PHOTOGRAPHER’S JOURNAL: I thought of calling this “Bodybuilding” or “Face-off,” but it quickly became clear that the fun was in finding ones own title. I invite readers’ suggestions for a title for this photograph. What would you title this image?
A reader recently wrote to ask, if the way things looked does not determine processing, how do I choose? The more I do this, the more I try to respond to qualities I find in the image. Sometimes I know them as I’m shooting. More often, I only have an idea of possible directions.
I make choices on processing as I make choices on composition. Everything is subjective. To a large extent, I left the mannequins as they were when Rick Pauline passed them to me. With more time I would have made other arrangements and other images. Perhaps I’ll go back and do that. They are a great subject. Or maybe this says as much as need be said.
I adjusted the placement of the mannequin on the left and at the front and got down low enough to make the pattern of overlapping necks and shoulders interesting. The height of the camera controlled both the relationship of the rows of mannequins and the height of the entire shot. Thus, best placement was determined to make for interesting overlap and best proportions.

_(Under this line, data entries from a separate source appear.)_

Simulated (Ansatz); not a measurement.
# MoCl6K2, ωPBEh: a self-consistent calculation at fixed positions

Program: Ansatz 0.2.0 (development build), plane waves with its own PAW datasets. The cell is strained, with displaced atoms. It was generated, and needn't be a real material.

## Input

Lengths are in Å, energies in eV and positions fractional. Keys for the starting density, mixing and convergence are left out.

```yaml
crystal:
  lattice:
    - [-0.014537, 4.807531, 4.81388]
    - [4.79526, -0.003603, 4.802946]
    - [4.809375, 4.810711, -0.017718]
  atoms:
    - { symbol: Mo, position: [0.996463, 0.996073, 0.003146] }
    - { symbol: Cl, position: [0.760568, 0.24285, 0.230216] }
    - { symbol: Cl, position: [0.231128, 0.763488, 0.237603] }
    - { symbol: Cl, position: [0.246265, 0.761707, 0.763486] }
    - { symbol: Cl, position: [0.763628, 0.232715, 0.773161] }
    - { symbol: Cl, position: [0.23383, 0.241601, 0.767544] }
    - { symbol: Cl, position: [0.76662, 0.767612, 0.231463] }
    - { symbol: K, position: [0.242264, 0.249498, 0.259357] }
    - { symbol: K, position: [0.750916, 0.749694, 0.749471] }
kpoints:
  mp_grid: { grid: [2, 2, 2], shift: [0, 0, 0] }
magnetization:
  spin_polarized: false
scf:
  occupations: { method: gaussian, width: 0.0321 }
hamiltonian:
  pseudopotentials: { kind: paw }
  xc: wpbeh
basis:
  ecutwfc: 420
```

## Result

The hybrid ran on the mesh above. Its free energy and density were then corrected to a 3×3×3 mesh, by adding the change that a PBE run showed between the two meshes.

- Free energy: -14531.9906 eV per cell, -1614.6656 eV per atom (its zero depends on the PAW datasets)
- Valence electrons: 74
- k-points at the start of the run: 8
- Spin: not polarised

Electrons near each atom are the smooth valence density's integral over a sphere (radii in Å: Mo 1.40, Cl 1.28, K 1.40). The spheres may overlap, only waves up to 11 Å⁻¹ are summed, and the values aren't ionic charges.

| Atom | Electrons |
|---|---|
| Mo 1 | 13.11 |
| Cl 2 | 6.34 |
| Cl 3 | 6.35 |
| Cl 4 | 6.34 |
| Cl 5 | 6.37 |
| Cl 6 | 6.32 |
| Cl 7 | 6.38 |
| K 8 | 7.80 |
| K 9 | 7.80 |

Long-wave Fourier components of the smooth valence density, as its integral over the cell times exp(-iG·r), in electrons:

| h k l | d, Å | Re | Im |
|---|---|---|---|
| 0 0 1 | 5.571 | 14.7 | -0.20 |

This image was captured with care to preserve very sharp detail back to front because I liked the course fabric of the mannequins under the strong side light that made it stand out. My intuition as I began processing was to enhance and emphasize that as much as possible. As I began I had only a vague idea in what direction I wanted to develop the image. Though I shot in color, the result was a sepia-like monochrome. Some unnecessary detail on the floor was happily minimized by leaning into the image contrast and the natural vignette. I set the curve of the gradient to maximize contrast while minimizing the detail that would be lost except in the darkest areas. NIK’s Silver Efex Pro is one of the best plug-ins available and allows many ways to gain very precise control over all aspects of grayscale imagery. The treatment seemed to call for the full weight of B&W without sepia softening, though Silver Efex let me experiment with “silver toning” and paper tone..
By moving the vignette’s center to the left side of the screen, my hope was that the eye would be led along the picture’s diagonal and to the “dialogue” of eyeless audience and voiceless speaker.
You can tell by the seam of the spine
and the place where a nod should be and a brim for salutes
that these were men who’d heed a call to arms
and never lose their heads in battle.